It is a beautiful instrument.
Anyone interested in the name and email address of the restorer, I will be glad to supply.
My Email firstname.lastname@example.org
- Robin Owens - 2008-07-15
First Harmony was a Meteo I traded it for my H77 in 1967, it hangs right by my side now. The guitar is full of 'craftsmanship' and is a joy to play. It never gives me an aching shoulder as it is so light, I use nines and always end up using the 3rd base pick up ,the sound from it is unique when I played it in the sixties it had such a thumping base sound, the switches when engaged from pick up to pick up, gave a massive boost it was a real thrill to play.I will never sell it.
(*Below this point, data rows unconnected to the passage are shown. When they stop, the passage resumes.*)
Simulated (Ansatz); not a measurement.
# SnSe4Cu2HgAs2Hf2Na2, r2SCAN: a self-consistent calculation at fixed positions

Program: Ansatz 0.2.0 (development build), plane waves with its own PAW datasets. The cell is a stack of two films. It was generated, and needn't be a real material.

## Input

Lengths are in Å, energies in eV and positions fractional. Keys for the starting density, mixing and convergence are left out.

- A.Theriault - 2008-11-23
I fround this guitar in a third hand music shop and fell in love, I had no clue what year it was from but I knew it was old and I had to have it, I paid $3oo dollars for this classic and will never part with it, Awesome guitar!
- Keegan - 2009-05-15
my grandma found one of these in her basement and gave it to me, i love it so much its the greatest thing ever, perfect for blues and rock so its my style!
- D. Bertrand VA. - 2009-05-27
I own a 1967 H77 and its in ex. cond. I bought it from a dealer in upstate N.Y. who was going out of business back in 1977. I paid $350.00 for it with the case. I've been playing it ever since! The tone is what grabs you. Great range. Yes the neck is a bit thick, but that justs adds to the fun. I'm going to be buried with this guitar!
- D. Taylor - 2009-09-16
I had an H-77 Harmony from 1970 until 2002. I traded it off after 32 years and it's like losing a child. I should have kept it. The tone of this guitar is a sound of it's own. The one thing I see different with mine... it had curly maple on the back. I did get more in the trade, than I could have ever sold it for.
- stevethetruck - 2009-11-09
I'm STILL playing mine. It is in perfect shape. I put 13 guage strings on it becasuse the scale is so short. They give it GREAT TONE and it's very playable/bendable even with the heavier strings. It has so many great sound options with all those pickups. I love using it in the studio or on stage.
- English Eddy - 2009-11-27
What a fab site!!! I have owned a Meteor and currently own a Sovreign and an H77 both of which my son who`s mouth has been watering for them since he could walk may pry from my cold lifeless hands.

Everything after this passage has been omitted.